Personal Statement
              Applicant: L. S. Y. Applied Program: Food Engineering

I have been fascinated with the science of food and food products since long before I knew I could earn a degree by studying the subject. I have always enjoyed experimenting with recipes and discovering how and why food would turn out a certain way. Unfortunately, I was not able to begin my university studies immediately after high school because I failed the National College Entrance exam due to carelessness and a lack of the willpower to study. It was a bitter lesson for me, but I did not give up and spent a sweltering summer studying countless textbooks. The hard work paid off, and I was accepted by the Food and Science and Engineering department of the Tianjin University of Commerce in 1997. This experience also gave me determination, drive and a sense of responsibility. Meanwhile, impressed by my perseverance, my parents promised to give me a chance by offering their financial and moral support.

I was determined not to let this opportunity slip away and I worked and studied very hard. As a result, I was able to earn two degrees at the same time with an excellent academic record. I was also a member of the Class Committee and our department's Student Union. I took part in many sports such as table tennis and basketball, and developed the habit of working out at the gym twice a week. These extracurricular activities helped me to relax and maintain a focus on my academic studies while also contributing to my self-confidence.

During my sophomore year, I took part in a student research training program. As a group, we conducted research into the properties and utilization of soybeans. This was a tremendous learning process for me because I had to learn and comprehend a level of professional knowledge in a research area with which I was previously unfamiliar, but within one month I was well acquainted with the whole program. By participating in this project, I learned media preparation, food analysis methods and other basic experiment skills. It was very exciting to see my roommates and classmates enjoy the food products that we designed.
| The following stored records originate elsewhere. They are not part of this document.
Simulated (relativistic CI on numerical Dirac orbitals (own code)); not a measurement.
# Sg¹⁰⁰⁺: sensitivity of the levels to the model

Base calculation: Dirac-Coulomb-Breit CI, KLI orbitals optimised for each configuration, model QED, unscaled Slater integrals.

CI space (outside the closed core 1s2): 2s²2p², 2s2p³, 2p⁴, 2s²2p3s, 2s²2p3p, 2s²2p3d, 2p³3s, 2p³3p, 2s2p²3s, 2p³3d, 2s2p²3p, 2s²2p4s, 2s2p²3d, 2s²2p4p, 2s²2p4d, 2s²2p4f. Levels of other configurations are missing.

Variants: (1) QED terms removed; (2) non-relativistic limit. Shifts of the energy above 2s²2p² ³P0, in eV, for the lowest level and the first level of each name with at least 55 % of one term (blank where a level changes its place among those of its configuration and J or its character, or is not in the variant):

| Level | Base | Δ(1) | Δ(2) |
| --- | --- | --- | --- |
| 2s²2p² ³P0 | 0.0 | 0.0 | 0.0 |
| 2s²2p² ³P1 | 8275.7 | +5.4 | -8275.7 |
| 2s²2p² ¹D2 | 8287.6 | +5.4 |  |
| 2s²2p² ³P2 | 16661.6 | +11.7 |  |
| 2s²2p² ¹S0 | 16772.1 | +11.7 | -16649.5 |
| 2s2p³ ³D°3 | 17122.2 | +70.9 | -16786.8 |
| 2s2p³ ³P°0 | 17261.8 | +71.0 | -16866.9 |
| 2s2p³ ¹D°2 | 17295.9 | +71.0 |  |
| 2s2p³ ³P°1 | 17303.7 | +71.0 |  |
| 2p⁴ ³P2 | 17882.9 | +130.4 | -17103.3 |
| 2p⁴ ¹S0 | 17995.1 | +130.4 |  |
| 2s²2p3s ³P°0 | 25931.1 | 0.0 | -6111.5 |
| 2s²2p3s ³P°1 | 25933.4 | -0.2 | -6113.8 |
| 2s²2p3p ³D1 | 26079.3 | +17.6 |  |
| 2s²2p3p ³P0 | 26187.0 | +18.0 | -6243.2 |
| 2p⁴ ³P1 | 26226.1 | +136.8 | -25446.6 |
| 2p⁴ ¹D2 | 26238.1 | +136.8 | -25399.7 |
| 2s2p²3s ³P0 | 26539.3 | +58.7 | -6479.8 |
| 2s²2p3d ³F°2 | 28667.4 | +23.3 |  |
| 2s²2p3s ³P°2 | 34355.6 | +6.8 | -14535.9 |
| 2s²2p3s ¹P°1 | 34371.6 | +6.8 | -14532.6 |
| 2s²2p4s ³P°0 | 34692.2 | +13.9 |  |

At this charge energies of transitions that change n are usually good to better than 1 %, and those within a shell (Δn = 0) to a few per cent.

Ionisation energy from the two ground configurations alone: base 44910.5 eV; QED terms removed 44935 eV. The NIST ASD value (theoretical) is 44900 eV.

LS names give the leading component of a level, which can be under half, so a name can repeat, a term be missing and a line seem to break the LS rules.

Despite my academic success, I still felt that I lacked focus in determining what I wanted to do in the future. I attended a lecture by a celebrated professor named Haoqian Tang, which proved to be a turning point in my academic career. Professor Tang opened my eyes to the advantages of interdisciplinary study by showing us that food science and technology should not be approached as an isolated field that is unrelated to the other sciences, rather that the other disciplines should strengthen and invigorate the subject. Professor Tang's wisdom held the solution to my lack of focus. Following that morning's revelation, I took a second look at my plan of undergraduate study and registered for a second major in Information Systems Management, which gave me a tremendous working knowledge in computer technology. Although this second major gave me a huge workload of forty class hours every week, it taught me valuable time management skills and how to use computer technology in the area of food engineering. Thanks to Professor Tang's provocative interdisciplinary theory, I gained a clearer perspective on the principles of food science and technology as well as my own future.

My professors noticed my newfound vigor and helped to push me to an even higher learning level. During my senior year, we were assigned to design a milk processing plant. I not only accomplished my work in advance but also designed the milk plant using CAD/CAM. This work experience put Mechanical Drawing into practice and also sharpened my insight into the whole procedure of plant design and manufacturing technology. I then found myself deeply absorbed in the design field. My thesis was titled "The Application of the Electronic Nose", which combined my knowledge of computers with my interest in food engineering. I set up an "electronic nose" with a sensor system and a computer recognition system that was able to detect pork meat odors by using gas sensors that measure the change in voltage due to the presence of certain chemicals. This allowed for mechanically judging whether pork meat was spoiled, which earned me high praise from my supervisor. Although the research only proved a small step toward understanding the spoilage mechanism, it was a big step for me. Through this work, I acquired valuable experience in every aspect of independent research, and I learned the value of integrating many disciplines within one project.

My studies in your Ph.D. program can help me to further develop my interest in the field of food science and engineering. I am fascinated with food engineering theory and equipment and mechanical drawing. I would like to conduct further research into improving existing food equipment or even inventing something entirely new that will help create safer food products. My primary research interest lies in the study of biosensor technology and its applications in the field of food engineering.

At Texas A&M, I am interested in working closely with Dr. Rosana G. Moreira as my supervisor. Dr. Moreira has indicated an interest in further study in biosensor technology and the development of nano-biosensors to detect microorganisms in foods, which falls in line with my academic interests. I would also like to work and study with Dr. Elena Castell-Perez because she is the Director for the Center of Food Processing and Engineering at Texas A & M, and I believe that I could learn much practical knowledge by studying under her guidance.

In the future, I would like to be able to design and develop my own food equipment for use in food engineering. Processing efficiencies related to the use of resources such as energy and water in a number of food operations will require dramatic improvements in the food engineering field. After carefully comparing the strengths of many universities, I found that the Institute of Food Science and Engineering at Texas A & M University would provide the ideal environment to continue learning. It provides a competitive and inspiring academic atmosphere, the chance for active and fruitful research, access to state-of- the-art facilities, and close interaction between students and its distinguished faculty. Perhaps most importantly, Texas A & M food scientists synthesize all of the sciences to make new breakthroughs in research. I know that I can thrive in this environment, and I look forward to your program to enrich my competency as a scholar and accomplished food science professional.